The auto workers’ strike is the latest in a series of labor-management conflicts that economists say could start having significant growth impacts if they persist.
So far, the United Auto Workers stoppage has impacted just a small portion of the workforce with limited implications for the broader economy.
But it is part of a pattern in labor-management conflicts that has resulted in the most missed hours of work in some 23 years, according to Labor Department statistics.
“The immediate impact of the auto workers strike will be limited, but that will change if the strike broadens and is prolonged,” Ian Shepherdson, chief economist at Pantheon Macroeconomics, said in a client note Monday.
United Auto Workers (UAW) members on a picket line outside the Stellantis NV Toledo Assembly Complex in Toldeo, Ohio, on Monday, Sept. 18, 2023.
Emily Elconin | Bloomberg | Getty Images
The UAW has taken a somewhat novel approach to this walkout, targeting just three factories and involving less than one-tenth of the workers at the Big Three automakers’ membership. However, if things heat up and it turns into an all-out strike, bringing into play the 146,000 union members at Ford, GM and Stellantis, that could change things.
In that case, Shepherdson sees a potential 1.7 percentage point quarterly hit to GDP at a time when many economists still fear the U.S. could tip into recession in the coming months. Auto production amounts to 2.9% of GDP.
A broader strike also would complicate policymaking for the Federal Reserve, which is trying to bring down inflation without tipping the economy into contraction.
“The problem for the Fed is that it would be impossible to know in real time how much of any slowing in economic growth could confidently be pinned on the strike, and how much could be due to other factors, notably the hit to consumption from the restart of student loan payments,” Shepherdson said.
American workplaces have taken a substantial hit from strikes this year.

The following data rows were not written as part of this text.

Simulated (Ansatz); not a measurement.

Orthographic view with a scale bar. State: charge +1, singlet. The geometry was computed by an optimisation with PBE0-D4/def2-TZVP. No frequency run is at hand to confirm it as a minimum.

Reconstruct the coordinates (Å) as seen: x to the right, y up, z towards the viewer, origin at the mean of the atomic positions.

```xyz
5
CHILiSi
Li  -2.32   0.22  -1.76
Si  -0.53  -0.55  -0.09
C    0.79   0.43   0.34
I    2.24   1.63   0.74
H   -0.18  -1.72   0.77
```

August alone saw some 4.1 million days lost this year, the most for a single month since August 2000, according to the Labor Department. Combined with July, there were nearly 6.4 million days lost from 20 stoppages. Year to date, there have been 7.4 million days lost, compared to just 636 days total for the same period in 2022.
Those big numbers have been the result of 20 large stoppages that have included the Writers Guild of America and Screen Actors Guild, state workers at the University of Michigan and hotel employees in Los Angeles. Some 60,000 health care workers in California, Oregon and Washington are threatening to walk out next.
After years of being relatively quiescent, unions have found a louder voice in the high-inflation era of the past several years.
“If you’re a corporate CEO and you’re not anticipating labor demands, you’re not tethered to reality,” Joseph Brusuelas, chief economist at RSM, said in an interview. “After the inflation shock we’ve gone through, workers are going to demand more money, given the … likelihood that they’ve lost ground during this period of inflation. They’re going to ask for more money, and they’re going to ask for workplace flexibility.”
Indeed, recent New York Fed data has shown that workers on average are asking for salaries close to $80,000 a year when switching jobs.
In the UAW’s case, the union has asked for demanded a 36% raise spread over four years, similar to the pay gains that automaker CEOs have seen.
But Brusuelas said that prospective 9% annual UAW increases shouldn’t have a major impact on macroeconomic conditions, including inflation.
Unions have made up a progressively smaller share of the workforce, declining to a record low 10.1% in 2022, about half where it was 40 years ago, according to the Labor Department. Just 6% of private sector workers are unionized, while 33% of government workers are organized.
“Labor strife is going to have a relatively small effect on the overall macro economy,” Brusuelas said. “This isn’t that big of a deal and it shouldn’t come as a shock following such a steep increase in inflation.”
Biden administration officials also are not sounding any alarms yet about the potential economic impact.
In the immediate term, the stoppage won’t show up in the September jobs numbers, at a time when payroll growth is decelerating.
“I think it’s premature to be making forecasts about what it means for the economy,” Treasury Secretary Janet Yellen told CNBC’s Sara Eisen in an interview aired Monday. “It would depend very much on how long the strike lasts and exactly who’s affected by it. But the important point, I think, is that the two sides need to narrow their disagreements and to work for a win-win.”